Tuesday, November 18, 2008
An interview with... Vince Gill
An interview with the country music star before his Friday show in Salem
In his concerts, Vince Gill says he likes to "include the audience, so that I'm not just playing at them."
Vince Gill fans, get ready for something different. The Nashville, Tenn., music man is taking requests.
But please, Roanoke Valley -- don't ask for "Freebird" when Gill and his band come to the Salem Civic Center on Friday night.
"No, and I hate anybody that requests it," Gill said, laughing, when asked if his combo had worked up a version of the notoriously over-requested Southern rock classic.
"I always ask 'em, I said, 'Do you go to Skynyrd concerts and ask 'em to play my songs?' " he said last week. " 'I doubt it.' "
Gill said he likes Lynyrd Skynyrd "as much as the next guy." But that's what you get with Gill -- a good-natured jokester who can needle Kanye West at the Grammy Awards, but get across without sparking a feud thanks to his mischievous grin and Oklahoma drawl. He's always cracking wise on television, which made him a popular and longtime host of the Country Music Awards.
So expect plenty of stories Friday from Gill, who said he will "yak a lot" at the Roanoke Symphony Orchestra-presented Picnic at the Pops show. But he and his three backing musicians -- an upright bassist, a pianist and a percussionist sitting on the very versatile instrument called a cajon -- will deliver songs from his three-decade career.
He'll start out with newer songs, including some from "These Days," the 2008 Grammy Award winner for best country album, and then start playing what the fans want to hear, he said.
"I think a lot of times people yell out requests and never feel like they get 'em," Gill said.
He said he's been having fun with the format, even during the occasional maelstrom of 1,000 voices shouting simultaneously for different songs.
"There's still some playing that goes on, lots of solos and things like that," he said. "But what I tried to do with this show was include the audience, so that I'm not just playing at them."
Gill thinks the Salem Civic Center will be a great venue for this show.
"It's not a honky-tonk," he said. "It's not a big arena. It's not, 'Hey, let's stand up and light our lighters and yell and scream.' It's sit and listen, and applaud a little longer, and it's a little richer."
Gill has written too many hit songs to mention them all here. The first four that come to mind are "Liza Jane," "One More Last Chance," "I Still Believe in You" and a classic of the crying-in-your-beer genre -- "Nobody Answers When I Call Your Name."
The latter two display his aching tenor voice. The first two are vehicles for great guitar solos.
Gill is not just a country music guy who plays some guitar. He is a player whose depth inspired Eric Clapton to invite him to play his Crossroads Guitar Festival in 2007. He recently sang and played with Sonny Landreth on that slide guitar wizard's recent CD, "From the Reach."
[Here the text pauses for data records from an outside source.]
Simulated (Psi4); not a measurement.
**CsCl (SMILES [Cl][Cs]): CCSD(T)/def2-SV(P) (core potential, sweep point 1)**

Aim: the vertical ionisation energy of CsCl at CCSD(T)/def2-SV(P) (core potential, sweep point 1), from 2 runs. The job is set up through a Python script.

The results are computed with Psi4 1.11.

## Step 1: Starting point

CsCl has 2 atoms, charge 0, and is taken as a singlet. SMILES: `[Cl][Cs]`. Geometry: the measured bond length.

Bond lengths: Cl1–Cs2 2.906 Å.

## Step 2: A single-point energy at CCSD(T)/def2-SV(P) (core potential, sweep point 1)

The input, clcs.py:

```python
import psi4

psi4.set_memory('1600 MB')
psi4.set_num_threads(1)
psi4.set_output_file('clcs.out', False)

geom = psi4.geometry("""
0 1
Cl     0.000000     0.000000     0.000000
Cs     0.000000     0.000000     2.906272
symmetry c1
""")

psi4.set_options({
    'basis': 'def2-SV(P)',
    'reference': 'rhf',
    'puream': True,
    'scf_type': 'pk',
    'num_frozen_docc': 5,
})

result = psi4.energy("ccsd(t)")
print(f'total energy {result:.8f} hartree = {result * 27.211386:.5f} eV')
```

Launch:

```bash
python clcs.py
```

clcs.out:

Add to that Gill's songwriting, and you get a trio of talents that got him inducted into the Country Music Hall of Fame last year. Despite his recent Grammy win, Gill said he thinks the days of huge hit records and mega-arena tours might be over. "These Days" was a multifaceted affair, with an A-list of guest artists helping him out on his songs.
But Gill is a musician, so he continues to write and record songs. He has just built a home studio, and he's looking forward to seeing how the music business model evolves over the next few years.
He has a complex view of the music business, which takes into account the behind-the-scenes people, such as show and record promoters, who have made careers of it. He doesn't want to see the evolution of technology and the do-it-yourself spirit knock them out of work.
"I don't mind being part of the big machine" when it comes to people in jobs like those, he said, adding: "I know what my heart is like, and ... I don't think I probably would make that choice very often, where it could mean a bigger payday for me if I aced that guy and that guy" out of jobs, he said.